War is good

I’ve been thinking a lot about the Wii recently, and its surprising success. Richard wondered last week whether it could bring an end to the console war. I don’t think it’s dominant enough to do any such thing, but more than that, I think it would be a really bad thing if it did.

One of the main arguments in favour of the console war has always been competition. Consumers benefit from a competitive market. Usually.

But historically, what benefit has there been from having multiple formats? Everyone was trying to do basically the same thing, in basically the same way.

Format holders would bang on about innovation, and how unique their format would be, but almost universally fail to deliver on that.

You might argue that we’ve had better – and 3D – graphics thanks to competition. But that’s a result of ever improving technology independent of consoles.

Analogue sticks? Surely just a logical progression of control in a 3D world.
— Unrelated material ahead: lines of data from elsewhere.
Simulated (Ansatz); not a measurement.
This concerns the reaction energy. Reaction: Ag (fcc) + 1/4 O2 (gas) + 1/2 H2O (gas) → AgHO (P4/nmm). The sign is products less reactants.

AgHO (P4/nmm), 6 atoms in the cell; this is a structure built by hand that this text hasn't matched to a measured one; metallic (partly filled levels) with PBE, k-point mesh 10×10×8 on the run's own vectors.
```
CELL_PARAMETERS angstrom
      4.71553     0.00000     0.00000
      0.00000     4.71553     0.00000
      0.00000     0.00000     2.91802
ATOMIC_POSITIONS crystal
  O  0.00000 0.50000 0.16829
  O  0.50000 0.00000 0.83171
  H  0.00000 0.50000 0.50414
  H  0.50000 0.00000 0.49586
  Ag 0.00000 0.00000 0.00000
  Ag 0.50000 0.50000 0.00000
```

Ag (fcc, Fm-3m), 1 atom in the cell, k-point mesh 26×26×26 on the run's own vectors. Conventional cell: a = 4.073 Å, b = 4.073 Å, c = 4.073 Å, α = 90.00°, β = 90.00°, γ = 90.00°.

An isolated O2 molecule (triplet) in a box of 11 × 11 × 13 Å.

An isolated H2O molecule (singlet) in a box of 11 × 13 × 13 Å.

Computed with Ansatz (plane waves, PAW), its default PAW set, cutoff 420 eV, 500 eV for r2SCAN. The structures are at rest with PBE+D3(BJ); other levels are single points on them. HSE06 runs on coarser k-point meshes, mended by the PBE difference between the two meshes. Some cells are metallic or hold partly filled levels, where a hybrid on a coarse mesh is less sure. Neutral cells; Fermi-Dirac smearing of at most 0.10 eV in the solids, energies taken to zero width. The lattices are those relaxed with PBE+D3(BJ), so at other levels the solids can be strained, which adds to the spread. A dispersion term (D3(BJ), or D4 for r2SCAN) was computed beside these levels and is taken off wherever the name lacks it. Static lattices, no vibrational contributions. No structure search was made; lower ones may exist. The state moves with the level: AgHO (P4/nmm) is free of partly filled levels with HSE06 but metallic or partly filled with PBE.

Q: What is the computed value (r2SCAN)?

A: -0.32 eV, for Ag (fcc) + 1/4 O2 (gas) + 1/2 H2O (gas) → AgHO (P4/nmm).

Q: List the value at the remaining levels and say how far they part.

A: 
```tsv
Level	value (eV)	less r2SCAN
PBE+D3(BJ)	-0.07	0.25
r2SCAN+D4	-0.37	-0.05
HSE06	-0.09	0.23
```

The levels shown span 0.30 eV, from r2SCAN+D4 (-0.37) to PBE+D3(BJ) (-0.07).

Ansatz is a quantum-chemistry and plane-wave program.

Lower prices? Competition always lowers prices, doesn’t it? I say just this: PlayStation 3.

But Nintendo’s lack of success drove them to the point that they had to take a risk, and try something genuinely differentiable. That gave us the Nintendo DS and the Wii.

Competition at work, says I. Previously, it was argued that all the consoles are so similar, there may as well just be one. Not so now, and to me that proves that there are still new ideas to come in gaming. To see them, we need competition.